[Moderated by Matt Jones]
The violence in football has always been a hot topic of debate. Especially recently after multiple suicides were committed by former football players. I touched on this issue briefly when the media were still up in arms over what regulations should take place to ensure the safety and health of players, but President Obama’s recent statements prompts me to once again address the issue. President Obama recently said, “If I had a son, I’d have to think long and hard before I let him play football.” That’s a pretty powerful statement coming from the most powerful man in America.
“You read some of these stories about college players who undergo some of these same problems with concussions and so forth and then have nothing to fall back on. That’s something that I’d like to see the NCAA think about.”
His statements intentionally call out the NCAA and encourage them to take action. Forbes magazine wrote an article that puts the NCAA in a very negative light and portrays the association as a group of individuals with agendas that don’t put the “student-athlete” first. Journalist Taylor Branch says it best: “For all the outrage, the real scandal is… that two of the noble principles on which the NCAA justifies its existence—“amateurism” and the “student-athlete”—are cynical hoaxes, legalistic confections propagated by the universities so they can exploit the skills and fame of young athletes.” If you review the actions of the NCAA the only thing you could do is agree.
“If the NCAA began penalizing member schools for failing to follow their concussion plans… that could convey the appearance that the NCAA has accepted a duty to protect students—creating a legal relationship between the NCAA and its student-athletes, and making the organization an easier target for the lawsuits it’s already facing.” ~Branch
The term student-athlete was created after a player died of a head injury he received in a football game. The term was created to fight against workman’s compensation insurance claims after his widow tried to file for benefits. It solved the problem of whether or not college football related injuries or deaths were considered a work-related accident. The widow received no money, and neither would anyone else after her. Because of this term several colleges have won numerous liability cases. It’s obvious that the NCAA could care less about the health and safety of the players.

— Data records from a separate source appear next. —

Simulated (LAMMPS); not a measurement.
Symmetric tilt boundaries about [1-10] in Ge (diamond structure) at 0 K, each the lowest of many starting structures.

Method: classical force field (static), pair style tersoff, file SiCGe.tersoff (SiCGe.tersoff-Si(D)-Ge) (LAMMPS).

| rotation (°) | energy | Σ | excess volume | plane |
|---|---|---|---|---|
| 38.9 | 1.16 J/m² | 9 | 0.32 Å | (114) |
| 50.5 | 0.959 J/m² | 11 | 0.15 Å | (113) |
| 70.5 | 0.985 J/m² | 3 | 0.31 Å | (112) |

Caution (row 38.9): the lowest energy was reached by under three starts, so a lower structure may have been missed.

Even after the players move on to play at the professional level, the NCAA will not pay them for using them in NCAA video games, etc. They basically own the player even after he has gone on to the next level. Thankfully, the athletes are just as fed up with the NCAA as the public and have begun taking them to court, trying to get the money they deserve.
The NCAA is under an even bigger microscope now that the corruptness in the association is coming to light; with players, law makers, students, coaches, etc., all looking into it and analyzing their next move. Calipari’s idea of having power conferences rule the college basketball scene seems more logical every single day and it’s the right move to take. If the NCAA and the universities aren’t protecting the student athletes from injuries than who is? It’s as easy to ignore the NCAA’s concussion rule as it is to breathe. Nothing is done to universities who fail to abide by the rule. Whether the NCAA wants to or not, the criticism from the public and media are forcing them to evaluate the way they have run things. Finally, there is more pressure then ever to put the player’s safety first. The question is how far does the public need to go in order for the NCAA to make changes and put the student-athlete’s interests before their own, something they’ve never truly done.
In this case, in order to move forward it is essential to look backward. The start of the NCAA was encouraged by Teddy Roosevelt, who was upset that Yale had created a $100,00 slush fund that put Princeton and Roosevelt’s Alma Mater, Harvard, at a disadvantage. Even the foundation that the Association was founded on isn’t one that was made for the protection or benefit of the athlete. With the NCAA being criticized more in the media now then they ever have been, if there’s a time to act the time is now. Perhaps Obama can use his voice to bring about change in college athletics that is way overdue. Hopefully his recent comments will make more players, fans, etc., take a stand and demand changes be made.